September 20, 2023 at 12:00 am
Comments posted to this topic are about the item Flexing for the Cloud
September 20, 2023 at 8:37 am
The cloud vendors all have their version of the Well Architected Framework. I recommend that you read about it before you start implementing anything in the cloud.
For AWS, the Certified Cloud Practitioner exam will ask you several questions on the Well Architected Framework. The exam is one of the most basic in the AWS canon though I feel very strongly that its importance as a foundation stone is far higher than the its low complexity would suggest.
The cost optimisation pillar of each cloud vendor's Well Architected Framework is the one to pay attention to here.
The 37Signals story about Leaving the Cloud is a case in point. I can remember Buck Woody and Andrew Fryer talking at SQLBits describing the cloud as someone else's data centre (or rather data centres) and it is. A series of massive data centres where most of us are constrained only by our budget. And that is the problem. We don't have to ask ourselves whether an extra server will physically fit in our computer room, whether we need to upgrade the power, cooling and a whole host of things that go with running our own hardware. Many of the cloud facilities we just use rather than manage. This leads to architectures that look good as a logical representation on paper (Powerpoint) but cost a lot when implemented physically.

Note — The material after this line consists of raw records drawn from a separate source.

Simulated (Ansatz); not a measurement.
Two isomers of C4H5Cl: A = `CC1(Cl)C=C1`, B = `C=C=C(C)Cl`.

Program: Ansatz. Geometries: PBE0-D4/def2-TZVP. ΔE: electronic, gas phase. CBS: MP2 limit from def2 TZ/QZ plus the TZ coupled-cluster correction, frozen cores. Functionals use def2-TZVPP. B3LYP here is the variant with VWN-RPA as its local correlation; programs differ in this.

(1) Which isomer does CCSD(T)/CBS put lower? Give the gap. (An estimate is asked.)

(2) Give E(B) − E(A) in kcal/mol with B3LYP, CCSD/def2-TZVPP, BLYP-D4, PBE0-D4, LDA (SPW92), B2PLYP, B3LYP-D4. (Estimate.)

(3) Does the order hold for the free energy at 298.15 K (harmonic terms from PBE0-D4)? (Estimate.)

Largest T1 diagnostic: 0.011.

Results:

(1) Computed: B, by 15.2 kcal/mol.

I feel that many companies have forgotten basic disciplines. It is easy to scale up and even easier to scale out but how often do we ask ourselves if these are the best options? Isn't this the equivalent of throwing hardware at the problem rather than solving the problem?
September 22, 2023 at 4:29 pm
Or if we have a known workload v a changing one. If you have a very well defined workload, then the cloud is $$$. might be easier to rent servers from a slightly smaller provider or rent space.